And was that marketing potential enhanced by the pictures’ raunchiness?

“Not at that time,” answers Sally.

“For a start, half the people on the site at that time were men,” adds Victoria.

“Fully clothed men.”

“Unfortunately so. And, as for the women, they were just us wearing nice dresses and well-applied make-up. There was a touch of cleavage at times, but nothing more than that.”

So what happened?

“I don’t know!” laughs Victoria.

“It all changed by very small increments,” explains Sally. “One woman would show a bit of her bra, and, seeing that, the next would go one stage further and show all of her bra, and then the next one would do away with the bra altogether and hold her breast in her hands…”

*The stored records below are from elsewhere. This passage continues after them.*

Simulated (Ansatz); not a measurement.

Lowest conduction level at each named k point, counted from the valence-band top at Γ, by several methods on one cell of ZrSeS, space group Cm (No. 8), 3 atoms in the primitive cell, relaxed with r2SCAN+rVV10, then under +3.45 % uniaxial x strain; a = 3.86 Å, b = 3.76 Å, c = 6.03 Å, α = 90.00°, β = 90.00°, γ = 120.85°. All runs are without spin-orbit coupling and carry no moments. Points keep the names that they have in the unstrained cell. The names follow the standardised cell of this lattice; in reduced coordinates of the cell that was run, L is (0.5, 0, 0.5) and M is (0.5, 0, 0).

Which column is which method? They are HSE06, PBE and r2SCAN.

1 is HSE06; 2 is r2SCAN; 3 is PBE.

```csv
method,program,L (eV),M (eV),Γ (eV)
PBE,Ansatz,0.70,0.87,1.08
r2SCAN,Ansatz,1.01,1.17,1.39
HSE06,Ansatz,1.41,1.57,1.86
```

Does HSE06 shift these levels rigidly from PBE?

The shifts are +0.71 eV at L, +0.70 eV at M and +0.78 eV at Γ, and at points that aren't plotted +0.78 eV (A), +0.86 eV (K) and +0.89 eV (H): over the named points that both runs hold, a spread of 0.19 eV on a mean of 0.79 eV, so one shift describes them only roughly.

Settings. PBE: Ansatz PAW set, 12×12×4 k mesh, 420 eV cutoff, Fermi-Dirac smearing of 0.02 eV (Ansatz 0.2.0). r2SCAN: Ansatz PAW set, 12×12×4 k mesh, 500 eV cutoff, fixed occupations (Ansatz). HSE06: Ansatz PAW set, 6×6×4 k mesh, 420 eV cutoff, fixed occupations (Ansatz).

“Then the fingers would start spreading wider and wider apart until, whoops! Is that a nipple? And so on. There was definitely an element of people trying to out-do each other – which isn’t surprising, I suppose, when you consider that most of them were still dating-agency types, effectively competing to attract the best men.”

And what happened to the men? Didn’t they want to get in on the act?

“They did at first, and there were some excellent photos submitted of men in their underpants,” smiles Sally. “But then, for whatever reason, submissions from women started to outnumber those from men – and the men’s latest newcomers section very quickly dried up after that. I think they increasingly felt that it was a site specifically for women to showcase themselves, even though we had never set it up that way.”

“More than one ex-boyfriend of mine has refused to submit semi-nude pictures of himself because he didn’t like the thought of being masturbated over by homosexuals. I suspect a lot of men felt that way,” adds Victoria. There’s a popular assumption – false, in my view – that only men are aroused by bare skin – of either sex.”

So how did Sally and Victoria feel about these developments? Were they upset that their very practical idea had been hijacked by shameless exhibitionists?

“Not at all,” says Sally. “We’ve never believed that there is anything indecent about the human body – and we were always quite happy to use its charms in our marketing campaigns. More than anything, we were just amazed people were brave enough to launch themselves into the notoriously unpredictable currents of the internet wearing so little. There’s know telling where their pictures might have ended up. In their boss’s inbox is one possibility. Or their mother’s…”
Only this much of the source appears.